Dollar Tipped to Rise on Next 'SOMA day', and that's this Thursday

- US Dollar could see another leg higher Thursday, say Nordea Markets.

- Fed to shrink balance sheet by $28.5 billion, driving bond yields higher.

- Bond yields have been back in the Dollar's driving seat in April and May.

© Robert Cicchetti, Adobe Stock

The US Dollar rose across the board Tuesday as traders fled to safety amid the latest developments in Italian politics and strategists at Nordea Markets have suggested the greenback could rise even further as liquidity is sucked from the global financial system. 

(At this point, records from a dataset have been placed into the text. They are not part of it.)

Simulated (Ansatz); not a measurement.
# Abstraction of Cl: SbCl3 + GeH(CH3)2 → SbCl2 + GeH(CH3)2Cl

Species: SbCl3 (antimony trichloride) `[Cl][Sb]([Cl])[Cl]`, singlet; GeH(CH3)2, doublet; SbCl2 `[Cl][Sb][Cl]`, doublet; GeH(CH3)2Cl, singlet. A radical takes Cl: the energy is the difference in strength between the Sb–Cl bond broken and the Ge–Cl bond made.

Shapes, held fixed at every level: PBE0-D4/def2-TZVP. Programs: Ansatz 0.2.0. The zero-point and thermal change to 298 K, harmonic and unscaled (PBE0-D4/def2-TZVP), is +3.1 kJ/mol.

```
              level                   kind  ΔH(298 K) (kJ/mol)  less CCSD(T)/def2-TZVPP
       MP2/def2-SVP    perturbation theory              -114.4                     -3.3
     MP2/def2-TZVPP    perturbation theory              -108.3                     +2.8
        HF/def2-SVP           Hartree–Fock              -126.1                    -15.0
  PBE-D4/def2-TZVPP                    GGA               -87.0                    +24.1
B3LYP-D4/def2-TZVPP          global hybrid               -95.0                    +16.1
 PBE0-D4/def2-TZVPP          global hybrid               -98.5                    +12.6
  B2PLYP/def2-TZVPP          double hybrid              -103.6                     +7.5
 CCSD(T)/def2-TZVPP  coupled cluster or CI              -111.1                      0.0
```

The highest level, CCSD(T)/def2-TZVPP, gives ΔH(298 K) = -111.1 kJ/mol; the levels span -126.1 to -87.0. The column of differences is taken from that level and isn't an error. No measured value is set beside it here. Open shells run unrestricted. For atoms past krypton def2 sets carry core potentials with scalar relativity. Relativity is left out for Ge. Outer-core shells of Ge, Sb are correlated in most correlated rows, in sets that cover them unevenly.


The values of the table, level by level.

Indeed, their research suggests this Friday could be a good day for the Dollar as this is when the Federal Reserve takes another step towards normalising its balance sheet.

US policymakers said in June 2017 they would slowly begin to shrink the Federal Reserve balance sheet from October, starting at a rate of $6 billion per month and working up to a maximum of $30 billion per month, in order to unload the $4.5 trillion of different bonds aquired by the bank through its post-crisis quantitative easing programmes.

The amounts involved are growing larger by the month and May 31 is expected to see the Federal Reserve swallow $28.5 billion of liquidity that would otherwise have remained in the market, which Nordea says could have implications for the US Dollar later this week. 

"For those interested in really short-term moves on financial markets, we like to point out that the three most recent redemptions have coincided with Dollar strength and weaker risk sentiment," says Martin Enlund, an FX strategist at Nordea Markets. "The next big redemption day is May 31, when 28.5bn comes due – a Sumo SOMA day!"

SOMA - System Open Market Account - is managed by the Federal Reserve and contains assets acquired through operations in the open market, notably through the period of 2008-2014 when the Fed bought significant amounts of US government debt to to ensure long-term interest rates remained low.

The Fed has been rolling over its holdings of debt on expiry date, however it is now in the process of letting the debt roll of its balance sheet and redeeming the full amount paid for the bonds, creating a demand for Dollars in the process.

SOMA Fed balance sheet

Enlund says this redemption will remove a hefty bid from the bond market and flags that the last time this happened the US Dollar rose by 0.7% and the S&P500 stock market fell by 0.7%, appearing to suggest they may do the same again. 

The Fed balance sheet had expanded from around $150 billion before the financial crisis to more than $4.5 trillion last year after three separate quantitative easing programmes saw it acquire trillions of Dollars in bonds. It used QE to force bond yields, which have a negative correlation with bond prices, lower as part of an effort to lift inflation and repair the labour market by stimulating economic activity. 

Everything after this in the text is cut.